Footage shot by French TV recorded quiet in the area immediately before
the attack (London Independent, 4/9/03).
Earlier in the day, the U.S. launched separate but near-simultaneous
attacks on the Baghdad offices of Al Jazeera and Abu Dhabi TV, two
Arabic-language news networks that have been broadcasting graphic footage
of the human cost of the war. Both outlets had informed the Pentagon of
their exact locations, according to a statement from the Committee to
Protect Journalists. As with the hotel attack, Pentagon officials claimed
that U.S. forces had come under fire from the press offices, charges that
were rejected by the targeted reporters.
The airstrike against Al Jazeera killed one of the channel's main
correspondents in Iraq, Tareq Ayoub, and injured another journalist,
prompting Al Jazeera to try to pull its remaining reporters out of Baghdad
for fear of their safety (BBC, 4/9/03). Personnel at Abu Dhabi TV escaped
injury from an attack with small-arms fire.
Al Jazeera, which the Bush administration has criticized for airing
footage of American POWs, has been attacked several times by U.S. and
British forces during the war in Iraq. Its offices in Basra were shelled
on April 2, and its camera crew in that city fired on by British tanks on
March 29. A car clearly marked as belonging to Al Jazeera was shot at by
U.S. soldiers on April 7 (Reporters Without Borders, 4/8/03).
International journalists and press freedom groups condemned the U.S.
attacks on the press corps in Baghdad. "We can only conclude that the
U.S. Army deliberately and without warning targeted journalists,"
Reporters Without Borders declared (4/8/03). "We believe these attacks
violate the Geneva Conventions," wrote the Committee to Protect
Journalists in a letter to Defense Secretary Donald Rumsfeld (4/8/03),
referring to the protection journalists receive under the laws of war.

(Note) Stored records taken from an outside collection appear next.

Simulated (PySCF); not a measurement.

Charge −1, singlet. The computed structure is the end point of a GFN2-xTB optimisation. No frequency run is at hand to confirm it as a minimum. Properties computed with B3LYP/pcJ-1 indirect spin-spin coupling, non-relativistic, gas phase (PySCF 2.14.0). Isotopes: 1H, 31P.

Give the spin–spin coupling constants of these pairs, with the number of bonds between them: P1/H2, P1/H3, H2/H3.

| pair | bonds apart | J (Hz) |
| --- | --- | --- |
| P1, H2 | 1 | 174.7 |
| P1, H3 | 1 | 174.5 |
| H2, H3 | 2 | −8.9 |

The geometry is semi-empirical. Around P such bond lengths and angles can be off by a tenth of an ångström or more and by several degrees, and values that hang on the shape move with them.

The attacks on journalists "look very much like murder," Robert Fisk of
the London Independent reported (4/9/03).
But the Pentagon, while expressing regret over the loss of life, rejected
the idea that its forces did anything wrong, and appeared to place blame
on the press corps for being in Baghdad in the first place: "We've had
conversations over the last couple of days, news organizations eager to
get their people unilaterally into Baghdad," said Pentagon spokesperson
Victoria Clarke (Associated Press, 4/9/03). "We are saying it is not a
safe place; you should not be there."
Kate Adie, a British war correspondent during the 1991 Gulf War, told
Irish radio prior to the war (RTE Radio1, 3/9/03; GuluFuture.com, 3/10/03)
that she had received an even more direct threat from the U.S. military:
"I was told by a senior officer in the Pentagon, that if uplinks-- that
is, the television signals out of... Baghdad, for example-- were detected
by any planes...of the military above Baghdad... they'd be fired down on.
Even if they were journalists.... He said: ' Well...they know this....
They've been warned.' This is threatening freedom of information, before
you even get to a war."
Clarke's claim that "we go out of our way to help and protect journalists"
is belied by the U.S.'s pattern of deliberately targeting "enemy"
broadcast operations. In the Kosovo War, the U.S. attacked the offices of
state-owned Radio-Television Serbia, in what Amnesty International called
a "direct attack on a civilian object" which "therefore constitutes a war
crime." On March 25, the U.S. began airstrikes on government-run Iraqi
TV, in what the International Federation of Journalists (Reuters, 3/26/03)
suggested might also be a Geneva Convention violation, since it the U.S.
was "targeting a television network simply because they don't like the
message it gives out."
Al Jazeera has also been targeted prior to the Iraq War. During the U.S.
invasion of Afghanistan in 2001, Al Jazeera's Kabul offices were destroyed
by a U.S. missile. In a report by the BBC's Nik Gowing (4/8/02), Rear
Admiral Craig Quigley, the U.S. deputy assistant defense secretary for
public affairs, claimed that the compound was being used by Al Qaeda-- a
charge the news outlet strongly denied-- and that this made it a
"legitimate target." The U.S.'s evidence? Al Jazeera's use of a
satellite uplink and its regular contacts with Taliban officials--
perfectly normal activities for a news outlet.
Quigley also made the improbable claim that the U.S. had not known the
compound was Al Jazeera's office, and asserted that in any case, such
information was "not relevant" to the decision to destroy it. "The U.S.
military," concluded Gowing, "makes no effort to distinguish between
legitimate satellite uplinks for broadcast news communications and the
identifiable radio or satellite communications belonging to 'the enemy.'"
Whether the U.S. is deliberately targeting independent media, or is simply
not taking care to avoid attacking obvious media targets, the failure to
respect the protection afforded journalists under the Geneva Conventions
is deeply troubling. Unfettered reporting from the battlefield is
essential to bear witness to the realities of war.